But Mitchell is making a rare appearance here at the behest of childhood friend Steve Sego of Port Orchard, who leads the Roxy Bremerton Foundation (see the concert information box above). Sego and Mitchell became acquainted while they were elementary school kids living in the Philippines. Sego had just arrived with his family to the tropical island nation, where his father had taken a job as a civilian engineer with the U.S. Navy. Mitchell’s father, who also was an engineer, had asked Brian (he’s called Stokes by his friends) to show the ropes to the new student at school.
“Steve is my oldest friend in life,” Mitchell related. “I don’t know anybody else who goes that far back in my life.”
Their bond is unusual for two people who early on led transient lives with families that moved often for work. “Steve is actually the only friend from back then that I kept in contact with from that far back. We just immediately liked each other,” he said.

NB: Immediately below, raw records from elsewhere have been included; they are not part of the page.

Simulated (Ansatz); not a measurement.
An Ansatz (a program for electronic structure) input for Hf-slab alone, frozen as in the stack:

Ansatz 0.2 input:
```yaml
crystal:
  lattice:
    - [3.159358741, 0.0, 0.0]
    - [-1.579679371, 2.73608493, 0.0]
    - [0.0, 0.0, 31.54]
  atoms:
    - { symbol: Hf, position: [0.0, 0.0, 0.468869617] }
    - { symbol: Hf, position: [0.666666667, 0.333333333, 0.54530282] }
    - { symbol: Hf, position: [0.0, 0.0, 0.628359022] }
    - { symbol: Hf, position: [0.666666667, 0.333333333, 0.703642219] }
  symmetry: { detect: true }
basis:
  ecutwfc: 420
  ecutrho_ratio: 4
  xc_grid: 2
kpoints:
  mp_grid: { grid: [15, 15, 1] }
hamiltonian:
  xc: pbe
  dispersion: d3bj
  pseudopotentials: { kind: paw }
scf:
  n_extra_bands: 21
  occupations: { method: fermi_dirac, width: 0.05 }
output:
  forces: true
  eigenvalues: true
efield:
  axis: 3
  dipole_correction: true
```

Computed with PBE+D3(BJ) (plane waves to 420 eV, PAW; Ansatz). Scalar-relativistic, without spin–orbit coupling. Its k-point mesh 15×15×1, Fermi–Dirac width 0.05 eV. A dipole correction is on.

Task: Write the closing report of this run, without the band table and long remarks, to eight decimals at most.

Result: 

“I think that actually prepared me well for my profession because that’s actually what happens when you do a Broadway show. You get together with a bunch of people — you see each other at their best and their worst, you have this very intense experience with them, and then when it’s over, you say goodbye and you may not see them ever again.”
A performer from early on
Mitchell freely admits that his love affair with show business has been a fortuitous adventure.
“It kind of fell on me instead of me falling into it,” he laughed. “I was always the musician in the family.”
Mitchell followed a family tradition of sorts from an early age when he was taught by his brother John how to sing duets at age 3 and then took up the piano at age 6. Tickling the ivories was his first love; he played the piano every day “unless I was sick” until he was 18.
Mitchell’s two older brothers, George and John, were the actors in the family and took part in high school plays. Being the youngest in the family, Brian was asked as he entered junior high if he wanted to take chorus, band or drama. He opted to follow in the thespian footsteps of his graduating brothers.
“I was so tired of taking chorus and band — I was always in the pit playing trombone or piano for the shows my brothers were doing — that I thought, ‘Well, there’s no longer any fraternal competition, so let me try drama.’ I tried it and it turns out I seemed to have some sort of proclivity for it.”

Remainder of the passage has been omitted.